Winter is a pretty big deal for our wildlife friends. The temperatures drop so rapidly that the littlest creatures must struggle to keep warm, and the bigger ones must find enough food to get through the night. Fresh water for drinking and bathing freezes over, grasses die off and other sources of food either get buried by huge blankets of snow or freeze solid. Insects hibernate or die off, and as a result, many animals struggle to find enough sustenance to stay alive.
This time of year is indeed very bleak for many animals, but there is a way we can help them – just a few simple yet vitally important actions can mean the difference between life and death during the harsher periods. Some of these tips are absolutely free – such as ensuring there is a source of water for wildlife – and yet they make all the difference.

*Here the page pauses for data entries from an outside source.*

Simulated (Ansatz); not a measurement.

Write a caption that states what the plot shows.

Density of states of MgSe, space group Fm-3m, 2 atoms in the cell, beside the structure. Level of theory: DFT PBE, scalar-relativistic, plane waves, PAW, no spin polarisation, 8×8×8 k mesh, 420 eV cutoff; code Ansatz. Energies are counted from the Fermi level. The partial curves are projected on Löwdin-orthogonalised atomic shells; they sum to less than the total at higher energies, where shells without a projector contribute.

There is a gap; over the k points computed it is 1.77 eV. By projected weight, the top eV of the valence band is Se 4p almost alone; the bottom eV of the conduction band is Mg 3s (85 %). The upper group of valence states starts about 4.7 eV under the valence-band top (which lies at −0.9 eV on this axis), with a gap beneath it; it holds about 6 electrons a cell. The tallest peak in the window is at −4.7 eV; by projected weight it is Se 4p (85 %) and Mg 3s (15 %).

1. Feeding the Birds (and Squirrels!)
While it is beneficial to feed our birds all year round (not white bread, though), the most important time of year is winter, when berries and seeds have all been eaten or have begun to rot, insects are hidden deep under the frozen earth, and extra energy is needed to keep warm both during the chilly days and the sub-zero nights. A good selection of mixed seeds is ideal for almost all birds that will hungrily visit your garden or balcony, and provides a lot of nutrition as well as being pretty cheap to buy. This time of year, birds will also benefit from fat – which can come in a variety of sources. The most common types are plant-based suet, which can be bought as cakes or in balls in many flavors to attract different species. Saturated fat is incredibly important for birds due to their high-energy lifestyles, so you can also leave out fresh coconut – just make sure it isn’t desiccated, as this is not only high in added sugars but actually swells up inside a bird’s stomach, which can kill them. A coconut cut in half and strung up makes a great cheap feeder.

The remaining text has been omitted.